I read this article with some trepidation, worried that the infamous gazillion Eskimo words for snow would be mentioned. And they were not... by the BBC. It was up to the Telegraph to bring up that cultural myth:
Everyone has heard of the Inuit having dozens or even hundreds of words for snow, but who would suspect the Albanians of having 27 different words for eyebrow, and 27 for moustache.
The Russians, who excel in the art of misery, offer razbliuto for the feeling one has for a former lover no longer loved.
Боже мой! Razbliuto was thoroughly discredited by Language Hat months ago! So when I saw the definitions of koshatnik:
(BBC) A koshatnik in Russian is a dealer of stolen cats.
(Telegraph) koshatnik - Russian for a seller of stolen cats
I was outraged. It means cat-lover, for heaven's sake! In fact, a Russian website about cats has a whole section on "You know you're a koshatnik if..." humor. But I decided to check my Russian dictionaries, and it's a good thing I did. Ozhegov has
КОША'ТНИК, -а, м. 1. Тот, кто промышляет ловлей кошек. 2. Любитель кошек (разг.). ж. кошатница, -ы (ко 2 знач.).
and that was apparently the source for Müller's entry:
коша'тник, а, m. 1. dealer in (stolen) cats. 2. (coll.) cat-lover.

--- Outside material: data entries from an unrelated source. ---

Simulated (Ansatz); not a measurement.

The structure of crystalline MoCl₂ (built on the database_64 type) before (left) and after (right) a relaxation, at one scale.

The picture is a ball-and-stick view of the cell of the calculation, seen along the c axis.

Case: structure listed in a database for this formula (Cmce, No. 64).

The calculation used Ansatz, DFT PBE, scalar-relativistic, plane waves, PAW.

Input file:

So I guess "Meaning of Tingo" is not totally out to lunch... These weird word books are like News of the Weird stories - high-fructose corn syrup for the brain.
See Language Log for an excellent post about this.
Sunday, September 25, 2005
Y R U HERE?
Looking for geek language? That's the most popular search term used by visitors to this page. I'm not sure what it means, but here are some guesses: computer terms and acronyms, IM or leet speak, or maybe just abbreviations used by geeks. FWIW I've added a new section to the sidebar at right containing links to some websites where you can search for that kind of thing.
Friday, September 23, 2005
Nushu For You Too
There's an intriguing article in the Guardian about Nushu, the forbidden tongue:
Nushu, the world's only language to be created and used solely by women, was finally declared extinct last year. But try telling that to the women still using it.
Doesn't that pique your interest? From reading the article, however, it's unclear whether Nushu is a full-fledged language or just a writing system. Pages at Ancient Scripts and Omniglot seem to indicate the latter. The Guardian article refers to Nushu in various places as a "secret code", "language", and "women's script".
It's all very interesting, though, and brings to mind the fact that in Heian Japan the hiragana script was used by Japanese women because they weren't allowed to learn Chinese characters.
Thanks to Naked Translations for providing the Guardian link!
Thursday, September 22, 2005
Monday, September 19, 2005
By the Powers, me hearties, I be bloody late jumpin' on th' Pirate Talk plank, aye. There be no 'scuse but that I be a scurvy landlubber 'n a lass to boot. Arr mateys, a round o' grog from Mad Bess Read!
Language Geek congratulates the president of Kazakhstan on passing his Kazakh language proficiency exam!
Many questions spring to mind on reading this short article. Who graded the exam? Did Mr. Nazarbayev stay up late studying for it? What was the theme of his 15-minute oral presentation - "Plans For My Third Term"?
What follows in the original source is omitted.